Tuesday, November 10, 2009

Recipe: Risotto with prawns and asparagus

I am, as the Chinese have a habit of saying, a fan tong (rice bucket). Rice is probably my favourite carbohydrate, and at least one meal of the day has to have rice in it, otherwise I'll feel ill. Some people, however, despite liking rice, are not fond of risotto, usually because they don't think it's real rice. This puzzles me, as the same people are usually more than happy to eat both noodles and pasta. In any case, despite my liking for the substance, I've never actually cooked risotto before, usually because it requires slaving away over a hot stove, and the chances of landing up with overcooked sludge seem very high.

Due to a friend (who is not as helpless a cook as he claims) going on and on about his midnight risotto-making, however, tempted me into cooking risotto for lunch this afternoon. After a few references to Bill Granger, Jamie Oliver and Gordon Ramsay's cookbooks, I decided all risotto recipes were basically the same, and didn't look that difficult.

Ingredients (Serves 1)

500ml chicken stock
1 glass (200ml) of white wine
100g risotto (I used Carnaroli)
Olive oil
25g of butter
1/4 onion, finely chopped
2 or 3 cloves garlic, finely minced
20g parmeggiano-reggiano
1/2 chilli, finely chopped
1/2 lemon
5 asparagus spears (more or less depending on taste)
5 medium-sized prawns, peeled (more or less depending on taste)
Parsley, to garnish

1. In a saucepan, bring the chicken stock to a boil, then lower the heat to a simmer, so that your risotto doesn't cool drastically when you add the stock.

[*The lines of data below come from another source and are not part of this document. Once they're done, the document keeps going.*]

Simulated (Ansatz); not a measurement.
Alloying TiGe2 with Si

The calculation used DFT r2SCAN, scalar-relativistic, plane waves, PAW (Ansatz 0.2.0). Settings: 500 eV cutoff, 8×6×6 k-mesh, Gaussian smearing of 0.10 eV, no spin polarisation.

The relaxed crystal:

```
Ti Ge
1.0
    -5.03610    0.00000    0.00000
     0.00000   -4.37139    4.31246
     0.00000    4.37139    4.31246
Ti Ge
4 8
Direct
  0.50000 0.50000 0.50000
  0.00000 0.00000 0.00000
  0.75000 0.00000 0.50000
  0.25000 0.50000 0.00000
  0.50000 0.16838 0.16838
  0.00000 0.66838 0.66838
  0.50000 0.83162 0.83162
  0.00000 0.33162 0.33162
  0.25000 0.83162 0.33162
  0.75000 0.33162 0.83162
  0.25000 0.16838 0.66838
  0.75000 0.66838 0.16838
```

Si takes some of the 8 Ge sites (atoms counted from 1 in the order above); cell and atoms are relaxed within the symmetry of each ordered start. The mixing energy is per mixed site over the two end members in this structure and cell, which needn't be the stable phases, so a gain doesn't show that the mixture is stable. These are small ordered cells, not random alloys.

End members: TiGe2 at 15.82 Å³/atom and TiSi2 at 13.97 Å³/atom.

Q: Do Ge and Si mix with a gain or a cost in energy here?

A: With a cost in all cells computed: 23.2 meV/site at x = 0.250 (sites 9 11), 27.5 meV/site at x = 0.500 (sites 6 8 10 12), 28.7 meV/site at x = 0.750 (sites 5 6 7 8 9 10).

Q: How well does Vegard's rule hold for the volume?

2. In a separate saucepan, lightly pan-fry your chilli, prawns and asparagus with the garlic in some olive oil until they are just cooked, then remove them and keep warm.

3. In the same saucepan, heat the olive oil and half the butter. Once the butter has stopped foaming, add the chopped onions, and cook till they have softened, but not browned.

4. Add the rice, letting the oil and butter coat the grains with a film of fat. Make sure your onions do not burn.

5. Pour in the white wine, which should sizzle satisfyingly as the alcohol cooks off. The wine will be absorbed quite quickly by the rice as you stir it.

6. Once the wine has been absorbed, add a ladle of hot stock to the rice. Stir the rice continuously on low heat to allow the starches to be released.

7. Once the stock has been absorbed, add another ladle of hot stock, and stir continuously over low heat.

8. Repeat this process, adding a new ladle of hot stock once the previous ladleful has been fully absorbed. It takes about 20 minutes before the rice becomes rich and creamy, so you should keep tasting as you go. You'll know when you're getting close, as by the fourth or fifth ladle the absorption rate of the rice falls dramatically, stirring requires much more effort, and the individual grains seem to merge into one another. What you're aiming for is a soft, creamy texture, and a "give" (not a crunch) when you bite into a grain.

9. Once the rice is cooked (but remains al dente), take it off the heat, add in the cheese and butter to enrich the risotto, and let it rest for two minutes to let the flavours develop.

10. Meanwhile warm your prawns and asparagus back up (in the empty saucepan that used to hold your stock), and squeeze a liberal amount of lemon juice over them.

11. Plate up by stacking the prawns atop the asparagus, and garnish with some roughly-chopped parsley.